Guilds

There was a time where the system of skill transferring was such that you would start out as an apprentice to learn the skill imposed upon you. You would be an apprentice to a master and through watching and consuming the information you would slowly learn the basics and the fundamentals and progress to more and more advanced stages until you are self a master taking on an apprentice.

I am not the first one to write about this system and how it can be applied to the modern way of working concerning many different disciplines. The thing is that information now only gets transcribed and you can at will consume it but there is no guidance and no context. Therefore it is harder to know what the right thing is to learn and the risk of a skill dying out is much higher. This loss of information can be quite costly.

I feel we are craftsmen as well, just like back then where you had to learn a skill like blacksmith, barrel-maker or shipwright, now you can learn the skill to be a designer, front end coder or DevOps engineer. The same structure can apply and you have apprentices, journeymen, masters and therefor also guilds. Guilds are the union of all of the same type, so a guild for the blacksmiths. That means the guild can set up rules and regulations on what should be the best practice and also share information on new processes and what works the best. If everyone can be better that means everyone will benefit.

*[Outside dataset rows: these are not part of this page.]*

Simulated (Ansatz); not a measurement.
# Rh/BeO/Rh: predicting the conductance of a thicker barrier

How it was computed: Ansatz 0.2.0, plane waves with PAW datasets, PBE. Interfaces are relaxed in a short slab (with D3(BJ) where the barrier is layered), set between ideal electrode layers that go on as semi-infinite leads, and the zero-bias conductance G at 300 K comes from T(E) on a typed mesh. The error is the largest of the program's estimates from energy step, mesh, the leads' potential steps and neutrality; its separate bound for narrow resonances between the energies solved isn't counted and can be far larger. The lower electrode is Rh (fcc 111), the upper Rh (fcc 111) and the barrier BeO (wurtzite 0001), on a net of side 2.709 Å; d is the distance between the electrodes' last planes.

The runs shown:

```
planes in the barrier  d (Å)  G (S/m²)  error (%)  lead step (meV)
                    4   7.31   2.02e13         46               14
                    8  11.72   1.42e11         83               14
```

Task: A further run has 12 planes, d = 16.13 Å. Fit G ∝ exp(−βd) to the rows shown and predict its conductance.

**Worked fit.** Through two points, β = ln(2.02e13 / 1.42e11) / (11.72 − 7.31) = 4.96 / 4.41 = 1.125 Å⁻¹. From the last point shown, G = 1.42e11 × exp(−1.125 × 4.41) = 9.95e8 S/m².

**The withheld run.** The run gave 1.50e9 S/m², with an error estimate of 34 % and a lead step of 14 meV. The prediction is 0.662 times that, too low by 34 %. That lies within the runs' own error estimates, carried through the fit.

In the modern world it would mean no skill dies out completely and you always have successors. For example core development teams, that are responsible for things like the Python core or Django Core, are now facing the problem that there is no new blood taking over and it is difficult to understand from scratch what the entire overview is like.

If there would be a simple path from apprentice to master then also it would automatically make it a career path and there is constant feedback on how many of what discipline there are.

We are digital craftsmen and I want to have a guild of sorts, more a collective, that is called Smell the Roses coding. It is purely doing something for the fun of doing it.